Thursday, March 23, 2017

A gift & A curse

Truly, finding another real empath is my greatest goal. one who is completely awake. I need to find one and talk to them. My great purpose to help the one who loved me. That black hole he says like a flame. Moths to the flame he said.

God, I cannot even begin to convey how I feel about everything.


I'm still attuned to the world very strongly, and I feel a fel wind blowing from the north. I've got a bad feeling about this.

Tomorrow I should not do anything rash. I have to be careful. I'm going to break poor Benjamin's heart. Perhaps JP finds it less cruel to make it so toys don't know their toys. I think they need to know they are and let them make that choice anyways.

His way of going about it is how he makes peace with it. Mine is mine. Both still work for us funnily enough. I wonder why we have this difference in thought process.

Gender dynamics being what they are.... perhaps.

And psychological impact thereof....

I can see it. I can be true to myself and not be bothered by him being true to his...

Is this what it means?

I think so. What works for me doesn't necessarily work for him. And I can't try to force or change him to do the things I find better. And limiting myself morally on black and white... in any way.... especially in this when it doesn't violate me...

I'm protective and territorial. More importantly than that, I love John Paul. I'm in love with him. Always will be. It's obnoxious in so many ways. I have to become him to be me with him. He still wants me. He still loves me. I know he does. Fuck, it's hard.

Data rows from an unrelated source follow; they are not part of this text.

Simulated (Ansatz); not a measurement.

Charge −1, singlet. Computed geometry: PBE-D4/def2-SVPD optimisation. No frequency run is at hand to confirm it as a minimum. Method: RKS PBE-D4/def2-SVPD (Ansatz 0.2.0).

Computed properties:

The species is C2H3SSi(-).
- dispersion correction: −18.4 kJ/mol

Being an empath and knowing that so much that is out there is wishful children having indigo dreams. The only things I've found that is true ... is that truth resonates. I feel it have a resonance just like I have a dissonance with lies. it's the grey inbetweens that I have a hard time with.

It's so hard, to feel so strongly. The world is a ridiculous place filled with ridiculous people. I am a ridiculous person. I just want to sing and dance and enjoy art.  I long for a utopia that can't exist on this planet. I want to save this human race. It can't be saved. We all must save ourselves. Do what we can for others.